Nine losing major party Arizona U.S. Senate candidates have made 12 subsequent bids for the office – falling short in all 12 attempts

In the coming days, Arizona Republican Blake Masters is expected to join the state’s intriguing 2024 U.S. Senate election field.

The race features Democrat-turned-independent incumbent Kyrsten Sinema (who has filed paperwork but has not officially announced her intentions), U.S. Representative Ruben Gallego seeking the Democratic nomination, and what is likely to be a contested GOP primary with high profile MAGA superstar and 2022 gubernatorial nominee Kari Lake among the possible candidates.

Masters’ announcement has been expected for some time, and when he files he will attempt to record a first in Arizona’s electoral record books.

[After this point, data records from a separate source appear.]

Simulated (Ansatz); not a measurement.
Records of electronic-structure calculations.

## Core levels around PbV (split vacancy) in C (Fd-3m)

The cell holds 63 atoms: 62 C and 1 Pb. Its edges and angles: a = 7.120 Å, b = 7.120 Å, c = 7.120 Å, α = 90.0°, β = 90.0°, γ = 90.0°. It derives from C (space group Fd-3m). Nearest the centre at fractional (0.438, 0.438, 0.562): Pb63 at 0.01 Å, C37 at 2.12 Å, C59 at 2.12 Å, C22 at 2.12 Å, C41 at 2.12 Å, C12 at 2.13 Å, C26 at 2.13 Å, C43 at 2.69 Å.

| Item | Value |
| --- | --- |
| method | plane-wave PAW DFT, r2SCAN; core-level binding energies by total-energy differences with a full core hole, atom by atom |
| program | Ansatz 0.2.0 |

Across Arizona’s 38 general and special U.S. Senate elections since 1914, there have been nine failed candidates for the office who have suited up a dozen times in subsequent campaigns to win a seat in the nation’s upper legislative chamber.

Masters, who lost the 2022 general election to retired astronaut Mark Kelly by 4.9 points, would be the 10th such candidate – and hopes to become the first to succeed.

Democratic State Senator Charles Rutherford was the first failed U.S. Senate hopeful from the state to run again for the office. The Phoenix attorney lost the 1926 primary to U.S. Representative Carl Hayden by 60.6 points in a two-candidate race with just 19.7 percent.

In 1928, Rutherford won 22.6 percent in the primary against incumbent Henry Ashhurst. He made his third and final U.S. Senate bid in 1934, finishing last with 4.5 percent in a five-candidate race won by Ashhurst.

Six other Democrats have fruitlessly followed in Rutherford’s footsteps:

  • Maricopa County Attorney and former state legislator Renz Jennings placed third out of five candidates with 18.5 percent in 1934’s U.S. Senate race. Jennings later became an Arizona Supreme Court Justice and 30 years after his loss he ran for the Senate again in 1964 and placed second with 34.7 percent in a six-candidate field.
  • Phoenix druggist Robert E. Miller lost the Democratic nomination four times: in 1938 (21.2 percent – a distant second, 44.3 points behind Sen. Hayden), 1940 (3.9 percent), 1950 (11.0 percent), and 1956 (17.6 percent).
  • Phoenix attorney Henderson Stockton placed third in the primaries of 1940 (4.7 percent) as well as 1944 (5.4 percent).
  • Roy Elson, a former aide to Senator Hayden, won the Democratic nomination in 1964 and 1968 but lost general elections to Governor Paul Fannin and former U.S. Senator Barry Goldwater respectively.
  • Phoenix schoolteacher Stuart Starkey won the 2000 Democratic primary as a write-in candidate, but did not receive enough votes to qualify for the general election ballot. In 2004, he won his party’s nomination without opposition but Senator John McCain trounced him by 56.1 points that November.

There have been three Republican retread candidates over the last 110 years including two during the last decade:

  • Phoenix attorney Burt Clingan won the 1938 GOP nomination without opposition en route to a 53-point loss to Senator Hayden. In 1940, Clingan lost the GOP primary – 15 points behind fellow Phoenix attorney Irving Jennings.
  • Political talk show host Clair Van Steenwyk of Sun City West won 5.7 percent in the open 2012 race to replace retiring Senator Jon Kyl. He received 3.6 percent of the vote four years later in what would be Senator John McCain’s last renomination victory.
  • Former State Senator Kelli Ward ran an impressive second to McCain in 2016 with 39.9 percent but fell short in 2018 with another second place primary finish, this time to U.S. Representative Martha McSally with 27.6 percent.

[McSally lost the 2018 general election by 2.3 points to fellow U.S. Representative Kyrsten Sinema and was appointed to the U.S. Senate by Governor Doug Ducey six weeks later after the death of Senator McCain. She would then lose the 2020 special election by 2.4 points to Mark Kelly.].

Arizona’s U.S. Senate primaries are less than 11 months away – scheduled to be held on August 6, 2024.

The 2022 primary won by Masters was the largest field in Arizona Republican Party history with five candidates.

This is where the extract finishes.